‘2000 Meters to Andriivka’ Documentary Review

The Ukrainian journalist Mstyslav Chernov gained fame for his debut documentary, 20 Days in Mariupol, a PBS and The Associated Press production. He returns to portray the ongoing conflict between Russia and Ukraine with 2000 Meters to Andriivka. His first film had an outstanding world premiere at the 2023 Sundance Film Festival and went on to win an Academy Award for Best Documentary Feature in 2024. The director would closely follow the Russian invasion of the city of Mariupol, in the north of Ukraine. His first feature would shock the audience for its frontality in showing the atrocities of war, especially the aggression on the civilian population in Mariupol. Two years after his acclaimed debut, Chernov shifts from the civilian perspective to the frontline with Andriivka. He documents the dispute between a Ukrainian battalion and the Russian army for the land of Andriivka, a village in the eastern part of the country. 

The director’s second effort shares plenty of similarities with the former work. Chernov, a journalist, chooses the traditional journalistic approach to tackle the theme. He displays a handheld camera to immerse the viewer emotionally in that conflict. The introduction features a lengthy sequence in a devastated battlefield, where multiple Ukrainian soldiers combat a Russian troop. In those prolonged minutes, it is notable that the differences from 20 Days are the subjects’ focus, shifting from civilians in the urban area to soldiers in an isolated rural site. Hence, the director is not afraid to record the violence in the conflict. We see wounded combatants lying on the burnt and moody soil. It is unclear whether some of those privates are alive or have passed away from those injuries, once Chernov fades away from that sequence, and voice-overs the establishing of the central discussion of the documentary. The audience is about to accompany the battle for the village over two thousand meters (equivalent to a thousand and two hundred miles) of distance.

There, after the compelling introduction, which assumes a more traditional POV of the battlefield, the director resumes his stylistic approach. He rejects the lack of narration, and, like his last film, the director uses the narrative resource as an oversimplification of the explanations. Exactly like the first film, which 2000 Meters is a spiritual sequence to, rescues the director’s mannerisms, who leans towards the journalistic roots rather than a cinematographic language. It is a fact that documentary media share their origins with journalistic practices. However, it should stand on its own, exist for itself. Yet, Chernov relies on the exuberance of POV shots and a handheld camera combined with his voice to tell this story. Thus, it misses the subplots and the narrative focus of this story. Even though it has an explicit objective of documenting the territory’s confrontation with the dominance of a village, it shifts different perspectives and abandons the central subjects. The death of some combatants is a mere sidenote in this major picture of a territorial dispute, and the individuals are not as remarkable as they should be for emotional purposes. 

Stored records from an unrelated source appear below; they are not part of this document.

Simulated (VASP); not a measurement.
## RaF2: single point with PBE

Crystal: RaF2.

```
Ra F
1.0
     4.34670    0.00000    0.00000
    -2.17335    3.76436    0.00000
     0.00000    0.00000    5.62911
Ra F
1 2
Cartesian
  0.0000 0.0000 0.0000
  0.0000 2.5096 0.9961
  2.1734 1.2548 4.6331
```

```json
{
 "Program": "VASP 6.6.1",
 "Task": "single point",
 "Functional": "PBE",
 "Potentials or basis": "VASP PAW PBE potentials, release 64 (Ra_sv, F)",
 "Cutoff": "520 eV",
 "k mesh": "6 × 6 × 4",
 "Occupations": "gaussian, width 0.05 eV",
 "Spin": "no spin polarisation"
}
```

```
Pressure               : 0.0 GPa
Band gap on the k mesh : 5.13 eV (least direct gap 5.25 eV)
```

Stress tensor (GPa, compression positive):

In the last three years, multiple directors dared to denounce the invasion of Russia and portray the violence in the country. However, the Academy Award-winning filmmaker decides to impact the viewer through the imagery. Therefore, he does not compose the images; he chooses to display a raw illustration of this dispute. We see the burnt ground, the mood, the destroyed trees, and the tanks stuck in the land. He decides to let the images do the talking; in this sense, the statement is an empty reporting on the feelings of the battalions and the pains of observing your companions dying. Ironically, the most impactful image composition of the film is an aerial shot of a cemetery with dozens of tombstones and the Ukrainian flags flying. This frame alone speaks louder than the previous hour and forty minutes of exclusive recording of the front. In the few scenes that it organizes in a cinematographic manner, the film is noteworthy. Still, the director decides to follow the opposite route. 

In the following effort, 2000 Meters to Andriivka, Mstyslav Chernov demonstrates the same mannerisms of his past work and diminishes the impact of the story about the dispute of a village destroyed by the Russians in Ukrainian territory. Thus, it works better when it organizes the picture in a cinematographic manner, especially with well-composed framing. Ultimately, it is a film that depends on the realistic portrayal of its images to impact the viewer, but it lacks context and better writing to achieve its goal. 

2000 Meters to Andriivka is now in limited theaters.